A problem encountered with OnehotCategorical and TraceEnum_ELBO

This is my VAE model and guide, with some unnecessary details omitted for simplicity. The model first generates “ys” from a uniform OneHotCategorical, and the shape of “ys” is (batch_size, 3). Then, the “ys” are put through an embedding layer to obtain “ys_emb” with shape (batch_size, 128). “ys_emb” are then put though an MLP to obtain the probability distributions of “hs”, from which “hs” are sampled with OneHotCategorical. Then, “hs_emb” are obtained in a similar way as “ys_emb”. Finally, “hs_emb” are put through an MLP to obtain the distributions of “xs” from which “xs” are sampled with OneHotCategorical. What is a little bit special here is that the distribution of “xs” (i.e. xs_prob) is three dimensional (batch_size, 25, 5). That is, for every independent sample, it consists of 25 independent categorical random variables, each with 5 possible outcomes.

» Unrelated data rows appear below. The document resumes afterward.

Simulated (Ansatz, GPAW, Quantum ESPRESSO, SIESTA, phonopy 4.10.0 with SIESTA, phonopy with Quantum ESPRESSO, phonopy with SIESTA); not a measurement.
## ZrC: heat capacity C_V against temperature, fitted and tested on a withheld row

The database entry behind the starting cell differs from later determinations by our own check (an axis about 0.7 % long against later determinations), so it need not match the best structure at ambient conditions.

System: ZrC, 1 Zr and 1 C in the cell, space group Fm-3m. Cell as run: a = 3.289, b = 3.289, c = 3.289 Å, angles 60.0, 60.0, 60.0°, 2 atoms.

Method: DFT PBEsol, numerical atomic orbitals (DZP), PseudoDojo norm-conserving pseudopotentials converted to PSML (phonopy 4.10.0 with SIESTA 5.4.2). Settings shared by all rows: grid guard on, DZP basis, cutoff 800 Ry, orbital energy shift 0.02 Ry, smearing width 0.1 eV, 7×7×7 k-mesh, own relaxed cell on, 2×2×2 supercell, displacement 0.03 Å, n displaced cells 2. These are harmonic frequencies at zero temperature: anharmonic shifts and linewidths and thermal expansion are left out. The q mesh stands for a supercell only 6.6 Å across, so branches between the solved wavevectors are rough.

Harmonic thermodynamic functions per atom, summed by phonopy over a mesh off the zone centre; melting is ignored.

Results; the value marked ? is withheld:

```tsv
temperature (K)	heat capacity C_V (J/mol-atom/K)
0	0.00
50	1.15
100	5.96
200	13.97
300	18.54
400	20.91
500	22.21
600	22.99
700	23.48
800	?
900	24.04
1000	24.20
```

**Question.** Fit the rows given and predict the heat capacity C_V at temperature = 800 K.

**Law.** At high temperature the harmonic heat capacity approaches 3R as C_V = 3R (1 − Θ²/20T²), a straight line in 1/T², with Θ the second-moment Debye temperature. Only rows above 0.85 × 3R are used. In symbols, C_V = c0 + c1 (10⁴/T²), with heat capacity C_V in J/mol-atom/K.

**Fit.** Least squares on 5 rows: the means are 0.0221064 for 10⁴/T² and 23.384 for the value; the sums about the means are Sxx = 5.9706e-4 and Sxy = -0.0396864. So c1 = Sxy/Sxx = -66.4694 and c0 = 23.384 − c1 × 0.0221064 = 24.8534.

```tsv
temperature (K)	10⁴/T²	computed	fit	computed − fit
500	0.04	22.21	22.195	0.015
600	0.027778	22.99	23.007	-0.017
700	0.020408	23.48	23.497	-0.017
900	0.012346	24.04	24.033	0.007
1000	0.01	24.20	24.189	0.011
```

class my_model(nn.Module):
    ...

    @config_enumerate(default="parallel")
    def model(self, xs, ys=None, hs=None):
        
        batch_size = xs.size(0)
         
        with pyro.plate("data"):
            alpha_prior = torch.ones(batch_size, self.y_size)/(1.0*self.y_size)
            ys = pyro.sample("y", dist.OneHotCategorical(alpha_prior).to_event(1), obs=ys)
            ys_emb = torch.mm(ys, self.emb_y)
            
            hs_prob = self.decoder_h.forward(ys_emb)
            hs_prob = hs_prob.exp()/hs_prob.exp().sum(axis=1, keepdims=True)
            hs = pyro.sample("h", dist.OneHotCategorical(hs_prob).to_event(1), obs=hs)
            hs_emb = torch.mm(hs, self.emb_h)
           
            xs_prob = self.decoder_x.forward([hs_emb])
            xs_prob = xs_prob.exp() / torch.mm(xs_prob.exp(), self.operator_x) # softmax with every 5 numbers
            if xs!=None:
                xs = pyro.sample("xs", dist.OneHotCategorical(xs_prob.reshape(-1,25,5)).to_event(2), obs=xs.reshape(-1,25,5))
            else:
                xs = pyro.sample("xs", dist.OneHotCategorical(xs_prob.reshape(-1,25,5)).to_event(2), obs=None)
        
    @config_enumerate(default="parallel")
    def guide(self, xs, ys=None, hs=None):
        with pyro.plate("data"):
            if hs is None:
                hs_prob = self.encoder_h.forward(xs)
                hs_prob = hs_prob.exp() / hs_prob.exp().sum(axis=1, keepdims=True)
                hs = pyro.sample("h", dist.OneHotCategorical(hs_prob).to_event(1))
 
            if ys is None:
                hs_emb = self.emb_h.forward(hs)
                alpha = self.encoder_y.forward([xs,hs_emb])
                alpha = alpha.exp() / alpha.exp().sum(axis=1,keepdims=True)
                ys = pyro.sample("y", dist.OneHotCategorical(alpha).to_event(1)) 

I utilized the following lower-level implementation of TraceEnum_ELBO in order to include a penalty term into the objective. Note that the “hs” are treated as latent variables.

model = my_model(...)
guide = config_enumerate(model.guide, expand=True)
loss_fn = lambda model, guide: TraceEnum_ELBO().differentiable_loss(model,guide,xs,ys,None)
with pyro.poutine.trace(param_only=True) as param_capture:
    loss = loss_fn(model.model,guide)
params = set(site["value"].unconstrained() for site in param_capture.trace.nodes.values())
optimizer_model = torch.optim.Adam(params)
for i in range(num_iters):
    loss = loss_fn(model.model,guide) + penalty
    loss.backward()
    optimizer_model.step()
    optimizer_model.zero_grad()

However, I encountered the following warning:
"TraceEnum_ELBO found no sample sites configured for enumeration. "

I think this means that the enumeration is not implemented as expected. (probably equivalent to Trace_ELBO?) Following the suggestion I found in this topic: GMM example in documentation gives warning about from TraceEnum_ELBO, I added infer={"enumerate": "parallel"} in the sample statement of “hs” in both model and guide, and had the following error:

“NotImplementedError: Enumeration over cartesian product is not implemented”

Does anybody know how to solve this problem? Sorry that the question is a bit long. Thank you so much for your time!

Woody